Press Releases

Conyers Announces Establishment of Bipartisan Over-Criminalization Task Force

Washington, DC, May 9, 2013

This week, the U.S. House Judiciary Committee passed unanimously, by voice vote, a resolution establishing an, “Over-Criminalization Task Force.”  Ranking Member John Conyers, Jr. (D-Mich.) will serve as an ex officio member of the task force.  Following the establishment of this task force, Rep. Conyers issued this statement:

“For the last several decades, Congress has decided that the answer to most every problem is to create a new federal crime with stiffer penalties.  As a result, Congress has passed more than 4,000 federal crimes, and federal agencies have promulgated an estimated additional 300,000 regulations that also impose criminal penalties - many without any mens rea requirement.  It is now time to put the brakes on the unchecked passage of duplicative and unnecessary legislation.

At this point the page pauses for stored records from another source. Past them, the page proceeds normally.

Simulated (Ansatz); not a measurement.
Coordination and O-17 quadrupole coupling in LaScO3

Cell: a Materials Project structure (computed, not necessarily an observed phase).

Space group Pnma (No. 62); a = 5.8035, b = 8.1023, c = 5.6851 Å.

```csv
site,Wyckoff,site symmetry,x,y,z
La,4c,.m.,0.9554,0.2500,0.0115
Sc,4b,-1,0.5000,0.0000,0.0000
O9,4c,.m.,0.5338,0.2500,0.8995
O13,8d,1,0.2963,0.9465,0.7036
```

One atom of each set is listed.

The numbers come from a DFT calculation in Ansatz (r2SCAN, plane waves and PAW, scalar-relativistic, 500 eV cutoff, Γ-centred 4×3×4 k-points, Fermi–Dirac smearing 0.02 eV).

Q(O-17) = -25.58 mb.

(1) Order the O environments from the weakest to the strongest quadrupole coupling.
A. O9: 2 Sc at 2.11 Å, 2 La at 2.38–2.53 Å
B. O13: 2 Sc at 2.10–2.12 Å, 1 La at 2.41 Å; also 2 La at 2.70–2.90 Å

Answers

“Accordingly, I applaud the creation of the Over-Criminalization Task Force.  We simply have too many laws and regulations that impose criminal penalties.  For example, Congress has established approximately 56 new crimes per year over the past several decades, many of which  have grown in severity with significant prison exposure, including mandatory minimum sentences.  As a result, the United States has the highest incarceration rate in the world with more than 200,000 individuals in federal prison and 1.8 million in state and local prisons.  This is simply unacceptable.

“It is my hope that the work of the Over-Criminalization Task Force will better inform Congress about the overarching problems of over-criminalization, and provide us with an effective roadmap for principled reform of the Federal criminal code.  We cannot ignore the fact that the serious deterioration of the quality of federal criminal law ultimately endangers the civil liberties of all Americans.”